Schmidt can bring Zebo to another level – Howlett
Published 26/03/2014 | 02:30
HE IS out of it now and even on weeks like this Doug Howlett has no lingering regrets.
He played his last game of rugby a year ago on Saturday, scoring a try against Glasgow Warriors before suffering the shoulder injury that brought the curtain down.
His only rugby involvement now is as a commercial ambassador with Munster – he divides his time between that and his globe-trotting work with OCI, a natural resources investment firm, that has taken him all over Europe and to west Africa.
If the fire was to be re-ignited, you'd imagine that an inter-provincial derby at a packed Lansdowne Road followed by the visit of Toulouse to Thomond Park for a Heineken Cup quarter-final would do the trick.
So far, though, he is not feeling left out. Having played in plenty of these tribal affairs since landing in Ireland in 2008, Howlett knows what the players are going through – even if Irish selection was never at stake for himself.
His compatriot Rob Penney has stoked the fires with his comments on Saturday's meeting being "Munster v the Six Nations champions", but Howlett remembers the frustration going the other way and reckons it has fuelled the Pro12 champions' drive to dominate the Irish game.
"I don't think that was Rob's intention (to stir things up), it was more of an observation and when you look at the teams that line out it will be close to it," he said.
"In general, all Irish teams tend to react better when they're backed into a corner.
"When I first came in, the majority of the Irish team was Munster-based and, talking to Leinster players at the time, they often used it as motivation. That boiled over into the period where they won those Heineken Cups.
"The roles are reversed a little where a lot of Munster guys want to play for the Irish team, and that's what makes it a crucial game."
"I really do think that the World Cup will be an exciting time for the Ireland team," he said at the launch of AIG Ireland's partnership with the GUI and ILGU.

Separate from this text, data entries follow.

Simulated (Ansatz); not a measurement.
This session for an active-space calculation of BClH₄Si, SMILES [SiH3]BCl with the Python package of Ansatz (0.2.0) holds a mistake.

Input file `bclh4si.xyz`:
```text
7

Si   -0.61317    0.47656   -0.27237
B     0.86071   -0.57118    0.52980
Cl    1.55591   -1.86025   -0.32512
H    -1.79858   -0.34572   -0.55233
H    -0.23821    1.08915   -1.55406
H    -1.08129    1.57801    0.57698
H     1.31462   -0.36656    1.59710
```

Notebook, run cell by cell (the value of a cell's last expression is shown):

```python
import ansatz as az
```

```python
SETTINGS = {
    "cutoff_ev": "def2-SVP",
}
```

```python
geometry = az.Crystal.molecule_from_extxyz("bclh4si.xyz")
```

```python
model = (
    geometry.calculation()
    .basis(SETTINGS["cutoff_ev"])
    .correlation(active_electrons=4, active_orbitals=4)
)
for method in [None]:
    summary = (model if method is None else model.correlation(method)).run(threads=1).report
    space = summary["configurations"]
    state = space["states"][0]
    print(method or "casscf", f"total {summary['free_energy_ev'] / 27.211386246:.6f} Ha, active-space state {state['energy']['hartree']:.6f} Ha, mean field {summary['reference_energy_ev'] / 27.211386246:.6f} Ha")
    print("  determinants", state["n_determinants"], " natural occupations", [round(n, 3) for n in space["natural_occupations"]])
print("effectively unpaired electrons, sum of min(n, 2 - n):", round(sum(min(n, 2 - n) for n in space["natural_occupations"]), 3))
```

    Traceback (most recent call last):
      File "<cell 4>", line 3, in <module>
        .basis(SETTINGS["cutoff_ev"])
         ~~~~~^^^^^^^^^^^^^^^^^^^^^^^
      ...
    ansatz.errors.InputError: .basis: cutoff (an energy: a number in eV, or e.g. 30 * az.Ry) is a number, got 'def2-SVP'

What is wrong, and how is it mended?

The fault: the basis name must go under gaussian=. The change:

"They're starting to build a lot of depth; I've always said we've got some good athletes in Ireland and Joe is creating a challenging environment where you have to earn your spot each week.
"With depth of talent, you can challenge guys and that brings the best out of players."
Although a seasoned international by the time he worked with Schmidt immediately before moving to Ireland, Howlett says he took a lot from his time working under the man who would move to Clermont and on to Leinster before landing the Ireland job.
"I did think he always had the potential," the All Black record try-scorer explained. "He was one of the coaches who I learnt a lot off and it doesn't surprise me to see the success that he's having, firstly with Leinster, and now with Ireland. He just challenges you at that level."
One Munster player out in the cold who Howlett feels could learn from the master is Simon Zebo.
"I have no doubt, 100pc," he said of Schmidt's potential to work well with Zebo. "I do know that he is very keen and he is right on the edge of proving he's capable of wearing an Ireland shirt again.
"We all have things to work on, but you look at what he does bring: he has the ability to break the line and to finish, which are prime ingredients you need when you're a winger. You need to be able to finish off opportunities, and he can do that in spades.
"He has a few games under his belt, he has primed himself, he's sharp and I think this weekend could be a big stage for him."
It was once Howlett's stage, but he's happy to hand it over to the next generation and reckons Munster are in good hands.
"These occasions are great to be part of but I get just as much enjoyment out of Keith Earls taking the field in the No 14 jersey – maybe a small little bit of me helped him along his way to be that No 14 for Munster," he said.
"The strength of Munster is the young guys who have come through the academy – Peter O'Mahony, Conor Murray, Simon Zebo, Tommy O'Donnell, JJ Hanrahan, Dave Foley... it goes on.
"They have been in the system, they know what Munster's about. They are now driving the team on.
"I was happy with how I left the game. I guess I compartmentalise that and say 'gee, that was a great time in my life'."